Metacafe banks $30 million ... YouTube officially intros advertising ... Video search ... EZTakes gets friendly with the iPod ... Panel at Toronto

- Metacafe just raised another $30 million in venture capital. While no video site has really yet figured out a great way to integrate advertising with their videos, clearly that's what the investors are hoping here.

- YouTube will officially start selling ads in some of its videos, according to the Wall Street Journal. YouTube won't use pre-roll ads. Emily Steel writes:

    YouTube...plans to sell these ads only on videos from its select content partners, whose original videos include professionally produced clips and user-generated content. The partners will earn a share of the ad revenue. The system is similar to Google's AdSense network, which matches ads to the content of a network of Web sites, and gives those sites a cut of the profits. YouTube, of San Bruno, Calif., has established revenue-sharing deals with more than 50 partners, including Ford Models and Warner Music Group Corp. YouTube declined to say what percentage of videos on its site comes from its content partners.

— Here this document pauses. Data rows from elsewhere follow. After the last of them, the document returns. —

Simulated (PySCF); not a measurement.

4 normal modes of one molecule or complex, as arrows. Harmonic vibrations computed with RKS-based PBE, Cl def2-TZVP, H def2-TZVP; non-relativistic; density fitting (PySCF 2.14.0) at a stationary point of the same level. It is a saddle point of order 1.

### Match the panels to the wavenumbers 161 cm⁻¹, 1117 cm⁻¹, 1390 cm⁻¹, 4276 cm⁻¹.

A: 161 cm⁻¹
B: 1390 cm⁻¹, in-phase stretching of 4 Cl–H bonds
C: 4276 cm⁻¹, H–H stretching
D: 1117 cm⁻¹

    YouTube started testing its in-video ad format in June and July on more than 200 videos from 20 content providers, and found that 75% of viewers watched the entire ad. The ads had five to 10 times greater click-through rates than standard display ads that appear on Web sites, YouTube said. Other ad models are in the works.


- The Journal looks at four video search sites (Truveo/AOL, Google, Yahoo, and BlinkX) and seems to like Truveo best.

- Jim Flynn, CEO of the Massachusetts movie download site EZTakes, sent a note that his site is about to start selling videos that can play on Apple's iPod. "Consumers, who could already burn EZTakes downloads to playable DVDs, can now also enjoy their purchases on their Apple iPods, and just about any portable media player that they may own in the future," the press release says.

- The panel I'm doing at the Toronto International Film Fest next month, on how filmmakers can use social media, has filled out nicely. It'll include Jason Klein of Special Ops Media, Sandi DuBowski of Films that Change the World, Bill Holsinger-Robinson of Spout, Christine Moore of Myspace, and producer Corey Marr. It's on Saturday, September 8th. See you there?